[petsc-users] ML and -pc_factor_shift_nonzero

Mon Apr 19 06:29:40 CDT 2010

Hi Jed,

>> ML works now using, e.g., -mg_coarse_redundant_pc_factor_shift_type
>> POSITIVE_DEFINITE. However, it converges very slowly using the default
>> REDUNDANT for the coarse solve.
>
> "Converges slowly" or "the coarse-level solve is expensive"?

hm, rather "converges slowly". Using ML inside a preconditioner for  
the Schur complement system, the overall outer system preconditioned  
with the approximated Schur complement preconditioner converges  
slowly, if you understand what I mean.

My particular problem is that the convergence rate depends strongly on  
the number of processors. In case of one processor, using ML for  
preconditioning the deeply inner system the outer system converges in,  
e.g., 39 iterations. In case of np=10, however, it needs 69 iterations.
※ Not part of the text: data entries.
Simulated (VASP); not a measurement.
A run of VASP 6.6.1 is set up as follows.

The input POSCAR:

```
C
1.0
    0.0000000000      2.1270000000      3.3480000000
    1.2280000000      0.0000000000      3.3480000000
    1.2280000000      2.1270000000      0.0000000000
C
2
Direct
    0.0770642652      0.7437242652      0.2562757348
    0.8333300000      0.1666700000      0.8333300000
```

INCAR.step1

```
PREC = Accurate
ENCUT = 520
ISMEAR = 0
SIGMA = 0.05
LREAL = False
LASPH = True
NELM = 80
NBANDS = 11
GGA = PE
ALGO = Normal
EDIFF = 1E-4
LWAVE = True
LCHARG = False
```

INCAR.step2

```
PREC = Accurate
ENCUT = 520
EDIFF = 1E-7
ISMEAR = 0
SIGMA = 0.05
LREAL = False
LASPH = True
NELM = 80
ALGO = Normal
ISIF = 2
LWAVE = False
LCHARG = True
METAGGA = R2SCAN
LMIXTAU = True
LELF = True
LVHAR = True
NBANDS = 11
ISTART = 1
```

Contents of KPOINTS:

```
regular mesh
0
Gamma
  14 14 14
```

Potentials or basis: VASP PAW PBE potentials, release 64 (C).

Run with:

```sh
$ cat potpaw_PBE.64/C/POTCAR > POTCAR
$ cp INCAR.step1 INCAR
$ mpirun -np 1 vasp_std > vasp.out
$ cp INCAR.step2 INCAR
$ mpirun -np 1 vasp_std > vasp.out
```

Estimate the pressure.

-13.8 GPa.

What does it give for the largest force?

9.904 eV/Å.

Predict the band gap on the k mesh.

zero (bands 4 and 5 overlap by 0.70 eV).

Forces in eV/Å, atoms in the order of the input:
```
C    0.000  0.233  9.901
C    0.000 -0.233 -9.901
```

This number of iterations is independent on the number of processes  
using HYPRE (at least if np<80), but the latter is (applied to this  
inner system, not generally) slower and scales very badly. That's why  
I would like to use ML.

Thinking about it, all this shouldn't have to do anything with the  
choice of the direct solver of the coarse system inside ML (mumps or  
petsc-own), should it? The direct solver solves completely,  
independently from the number of processes, and shouldn't have an  
influence on the effectiveness of ML, or am I wrong?

> I suggest
> starting with
>
> -mg_coarse_pc_type lu -mg_coarse_pc_factor_mat_solver_package mumps
>
> or varying parameters in ML to see if you can make the coarse level
> problem smaller without hurting convergence rate.  You can do
> semi-redundant solves if you scale processor counts beyond what MUMPS
> works well with.

Thanks. Thus, MUMPS is supposed to be the usually fastest parallel  
direct solver?

> Depending on what problem you are solving, ML could be producing a
> (nearly) singular coarse level operator in which case you can expect
> very confusing and inconsistent behavior.

Could it also be the reason for the decreased convergence rate when  
increasing from 1 to 10 processors? Even if the equation system  
remains the same?

Thanks a lot,

Kathrin